Participants of the December 1989 coup later blamed perceived deficiencies in the Aquino government in areas such as graft and corruption, bureaucratic inefficiency, and lenient treatment of communist insurgents as the reasons for the coup. [Davide Commission Report 470]

to my mind, every one of those coup attempts in the time of cory was either enrile-RAM and/or marcos-loyalist instigated to undo the mistake enrile made in EDSA of supporting cory’s claim to the presidency instead of just grabbing the power.  wala lang sa kanila ang bloodshed, okay lang, as we saw in ’89.  galit na, pa, rin sila noon sa komunista and they hated cory for not heeding enrile’s and FVR’s advice not to release all political detainees, joma and ka dante in particular.  and they hated that there were leftists in cory’s cabinet.

it’s been almost 30 years, the amnestied galvez is now AFP chief of staff in the time of duterte.  his latest sumbong is really a lament about the image of the military.

The propaganda that there is a “looming dictatorship” under Duterte is delivered to the students through film showings and plays in the campus, he said.

“Nakikita natin na parang they are branding the government. May dramatization na ‘yung martial law nung Marcos regime, then they associated it to the current administration,” the AFP chief said.

Galvez admitted that the military committed “many abuses during the 1972 declaration of martial law,” but assured the public that the institution has “changed a lot.”

“It’s very unfair for us. ‘Yung tinatawag nating martial law ngayon, pinag-iigi namin,” he said.

“Nakita natin during the Marawi crisis, we declared martial law Mindanao-wide. Talagang ‘yung rules of engagement, ‘yung human rights talagang we are promoting it,” he said.

so, is the good general advocating censorship?  and does he really think marawi is anything to brag about?  and what exactly is general galvez warning us about here in the metro?  expect a bombing here, a bombing there, an ambush here, an ambush there, that duterte will blame on the communists, sabay impose martial law nationwide, and declare a revolutionary government thereafter a la cory?  and then, what?  annoint a successor, and then step down?  bongbong takes over, backed by a military junta?  ito ba ang pinapangarap ni galvez at ng sandatahang lakas?

it’s like galvez and his ilk are caught in a time warp, aching for the good old marcosian days when the military reigned violently supreme.  as though EDSA never happened, as though we have not seen for ourselves that soldiers can be disarmed by great numbers of unarmed people ready to die for country.

galvez et al should have taken the cue instead from FVR who considered EDSA a way of atonement for his role in martial law.  EDSA could have occasioned a reinvention of the military as a force in the service of the people and not in the service of a repressive oppressive state.

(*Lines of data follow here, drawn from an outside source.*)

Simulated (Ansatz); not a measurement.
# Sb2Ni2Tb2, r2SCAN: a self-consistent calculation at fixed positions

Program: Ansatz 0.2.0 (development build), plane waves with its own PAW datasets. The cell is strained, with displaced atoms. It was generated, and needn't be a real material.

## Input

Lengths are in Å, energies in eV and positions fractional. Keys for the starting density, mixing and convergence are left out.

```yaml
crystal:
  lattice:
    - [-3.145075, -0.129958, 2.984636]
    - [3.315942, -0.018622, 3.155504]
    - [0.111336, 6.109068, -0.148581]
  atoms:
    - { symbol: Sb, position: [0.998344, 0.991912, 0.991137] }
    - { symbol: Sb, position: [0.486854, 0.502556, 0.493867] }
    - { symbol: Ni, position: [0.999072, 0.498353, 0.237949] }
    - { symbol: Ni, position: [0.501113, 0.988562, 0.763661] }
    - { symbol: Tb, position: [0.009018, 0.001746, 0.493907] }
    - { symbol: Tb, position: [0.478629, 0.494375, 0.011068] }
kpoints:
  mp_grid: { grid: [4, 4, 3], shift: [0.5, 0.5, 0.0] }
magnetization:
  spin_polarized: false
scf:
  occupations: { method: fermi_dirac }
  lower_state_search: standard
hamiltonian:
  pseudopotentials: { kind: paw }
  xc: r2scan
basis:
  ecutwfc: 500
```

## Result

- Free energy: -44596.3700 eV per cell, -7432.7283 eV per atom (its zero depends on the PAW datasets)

level up naman, mga sir.  hindi komunista ang matinding kaaway kundi kahirapan at korupsyon, economic and environment policies that favor the rich, foreign policies that favor foreign interests, at kung anoano pang systemic flaws begging for change.

konting nuance please, mr. general.  ano ba talaga ang agenda?  ma-so-solve ba ang inflation, high prices, falling peso?  dumadaing na ang bayan.  pahirap nang pahirap ang buhay.  we’re not in the mood for bad jokes.

tete-a-tete on EDSA

juan ponce enrile’s EDSA story has come in installments.  three (3) so far.  the first via presscons during EDSA and a lengthy interview soon after.  the second via his published memoir (2012).  and the third via that one-on-one with bongbong marcos on social media.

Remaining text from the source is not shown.